A recent study in Geophysical Research Letters — "Dust charging and transport on airless planetary bodies" (Wang et al. 2016) and reported in the ScienceAlert article "NASA just explained why Moon dust is 'levitating' above the lunar surface" — seems to explain the phenomenon through laboratory simulation experiments which observe what occurs when micron-sized dust is exposed to ultraviolet (UV) radiation or electrically-charged gases known as plasmas.
From these experiments, the researchers observed that:
In both cases, the dust particles would leap several centimetres above the surface.
The experiment observations can be seen below:
Image source: Science Alert article linked above
Thus, one can conclude that on the Moon light would scatter through these levitating particles to create the horizon glow.
The mechanism behind the 'levitation' is stated as being:
This is due to the reaction [with the plasma and UV light] causing an emission and re-absorption of electrons inside 'micro-cavities' formed between neighbouring particles, which can generate unexpectedly large electrical charges and intense repulsive forces.
These forces cause the dust particles or clusters to lift off the
surface, or 'levitate'.
Although the effects are observed with the lunar horizon glow, the researchers expect that effect would cause a suspension of dust across the entire lunar surface to some degree.
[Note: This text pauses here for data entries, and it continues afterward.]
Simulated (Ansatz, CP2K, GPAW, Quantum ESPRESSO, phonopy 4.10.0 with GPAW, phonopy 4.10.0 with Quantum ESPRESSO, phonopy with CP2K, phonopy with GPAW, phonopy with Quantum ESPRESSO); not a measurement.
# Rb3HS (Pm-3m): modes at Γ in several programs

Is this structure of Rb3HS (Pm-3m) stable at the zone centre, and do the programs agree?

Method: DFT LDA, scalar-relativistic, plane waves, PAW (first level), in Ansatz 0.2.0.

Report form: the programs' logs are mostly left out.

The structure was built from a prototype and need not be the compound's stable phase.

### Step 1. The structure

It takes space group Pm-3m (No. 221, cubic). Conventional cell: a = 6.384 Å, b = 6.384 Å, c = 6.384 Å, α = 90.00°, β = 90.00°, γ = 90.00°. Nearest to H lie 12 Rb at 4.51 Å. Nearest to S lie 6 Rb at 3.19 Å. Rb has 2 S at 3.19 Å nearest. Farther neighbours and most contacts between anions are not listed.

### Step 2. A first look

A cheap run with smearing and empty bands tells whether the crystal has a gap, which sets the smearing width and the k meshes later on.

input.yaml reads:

A significant implication of this research is stated in the NASA article "Dust “Floats” Above Lunar Surface: Electrostatic Dust Transport Reshapes Surfaces of Airless Planetary Bodies" as:
The laboratory observations also showed dusty surfaces becoming smooth as a consequence of dust mobilization. These electrostatic dust processes could help to explain the formation of the “dust ponds” on asteroid Eros and comet 67P, and the unexpectedly smooth surface on Saturn’s icy satellite Atlas.